These examples are similar to the ones I posted last month: one person, two experiment conditions (classes), four runs, four examples of each class in each run. Classifying with linear svm, c=1, partitioning on the runs, 100 voxels.Images are of the weights from the fitted svm; averaged over the four cross-validation folds.
In each case I generated random numbers for one class for each voxel. If the voxel is "uninformative" I copied the set of random numbers for the other class, if the voxel is "informative" I added a small number (the "bias") to the random numbers to form the other class. In other words, a non-informative voxel's value on the first class A example in run 1 is the same as the first class B example in run 1. If the voxel is informative, the first class B example in run 1 will be equal to the value of the first class A example plus the bias.
I ran these three ways: with all the informative voxels being identical (i.e. I generated one "informative" voxel than copied it the necessary number of times), with all informative voxels equally informative (equal bias) but not identical, and with varying bias in the informative voxels (so they were not identical or equally informative).
Running the code will let you generate graphs for each cross-validation fold and however many informative voxels you wish; I'll show just a few here.
In the graph for 5 identical informative voxels the informative voxels have by far the strongest weights, when there are 50 identical informative voxels they 'fade': their weights are less than the uninformative voxels.
Linear svms produce a weighted sum of the voxel values; a small weight on each is needed when there are so many identically informative voxels.

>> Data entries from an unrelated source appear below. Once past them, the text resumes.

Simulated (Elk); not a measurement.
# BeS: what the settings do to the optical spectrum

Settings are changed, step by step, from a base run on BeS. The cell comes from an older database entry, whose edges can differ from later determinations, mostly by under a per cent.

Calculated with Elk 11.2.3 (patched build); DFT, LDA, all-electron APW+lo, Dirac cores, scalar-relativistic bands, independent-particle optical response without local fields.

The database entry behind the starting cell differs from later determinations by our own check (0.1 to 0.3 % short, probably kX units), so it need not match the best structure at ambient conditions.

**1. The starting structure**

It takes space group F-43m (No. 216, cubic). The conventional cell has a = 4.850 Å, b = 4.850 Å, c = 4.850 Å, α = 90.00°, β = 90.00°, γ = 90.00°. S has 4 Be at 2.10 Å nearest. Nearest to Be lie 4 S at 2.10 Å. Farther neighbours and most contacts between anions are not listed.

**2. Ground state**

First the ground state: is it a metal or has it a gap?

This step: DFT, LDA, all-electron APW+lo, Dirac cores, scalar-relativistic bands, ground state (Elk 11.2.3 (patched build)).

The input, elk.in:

The accuracy is higher than with the 50 identical informative voxels, though the bias is the same in both cases.
The most striking thing I noticed in these images is the way the weights of the informative voxels get closer to zero as the number of informative voxels increases. This could cause problems when voxels have highly similar timecourses - they won't be weighted in terms of the information in each, but rather as a function of the information in each and the number of voxels with a similar amount of information.